The Order of the Companions of O.R. Tambo in Silver

Prof Amii Omara-Otunnu (US/Uganda) Awarded for:

His excellent contribution to the global fight for democracy and social justice. He has been a reliable, tried and tested friend of South Africa. He is well-known for his efforts to build international partnerships between our academic institutions and those in other countries.

Prof Amii Omara-Otunnu was educated at Makerere University, Uganda and earned a Bachelor of Arts (BA) Honours (cum laude) degree in Social Studies from Harvard University, a Master of Science in Political Science from the London School of Economics, and a BA (Honours) degree in Jurisprudence (Law) and a Doctor of Philosophy in History from the University of Oxford.

Omara-Otunnu is a committed advocate of Pan-African solidarity and a long-time activist in the anti-apartheid movement. In 1999 he initiated and played a key leadership role in negotiating with the African National Congress (ANC) to establish a partnership between the oldest liberation movement in Africa and the University of Connecticut (UConn).

Following the agreement between the two institutions, he served as Executive Director of the UConn-ANC Partnership, which consisted of three projects: comparative human rights, oral history and archives.

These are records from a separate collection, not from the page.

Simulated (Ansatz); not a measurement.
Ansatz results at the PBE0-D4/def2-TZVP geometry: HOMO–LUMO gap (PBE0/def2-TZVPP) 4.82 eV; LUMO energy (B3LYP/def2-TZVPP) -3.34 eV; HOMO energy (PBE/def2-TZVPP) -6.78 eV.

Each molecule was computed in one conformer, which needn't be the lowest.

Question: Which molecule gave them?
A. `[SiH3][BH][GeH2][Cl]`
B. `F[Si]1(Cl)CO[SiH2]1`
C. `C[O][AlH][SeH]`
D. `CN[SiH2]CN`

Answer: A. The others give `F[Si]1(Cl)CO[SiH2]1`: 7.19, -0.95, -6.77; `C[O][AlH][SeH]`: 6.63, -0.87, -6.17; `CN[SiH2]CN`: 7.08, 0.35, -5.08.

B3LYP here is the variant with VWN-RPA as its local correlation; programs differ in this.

He received generous funding from the Mellon Foundation to carry out the various projects under the UConn-ANC Partnership. He also led the UConn-University of Fort Hare (South Africa) international linkage, as its director.

The linkage, whose main objective was reciprocal capacity-building at the two institutions, was funded by a Tertiary Education Linkages Project grant from the United Negro College Fund. Under the Partnership, 10 South Africans were awarded scholarships to study at UConn.

He has been involved in movements for democracy, human rights and social justice in pre- and postapartheid South Africa and other countries around the world. He held a wide range of key leadership positions as both an undergraduate and a graduate student.

He has been invited by the United Nations (UN) Security Council to discuss approaches to international security through regional organisations.

In 1984, he was a member of a United Nations Educational, Scientific and Cultural Organization delegation of experts to Beijing, China, for a conference aimed at identifying ways to eliminate racism and its impact worldwide.

In 1995, he was one of five international scholars selected to work on a project with the International Peace Institute in Oslo, Norway, on the issue of armed conflict and democratisation in Africa. Omara-Otunnu is a member of the Connecticut Governor’s Board on Trade with Africa, and has been consulted by the US Department of State.

He engages these causes as a scholar and an advocate, by shaping policy and building structures and alliances through which to effect positive change in society. Omara-Otunnu has received international recognition, including an entry into the 2001 edition of Marquis Who’s Who in the World.

His academic interests span the areas of jurisprudence and constitutional and administrative law, civil-military relations, Pan Africanism and leadership in Africa.

He places a special focus on the interplay of politics, the military and human rights in Sub-Saharan Africa, and has received research support from the Ford Foundation, Harvard University, and the Society for the Protection of Science and Learning.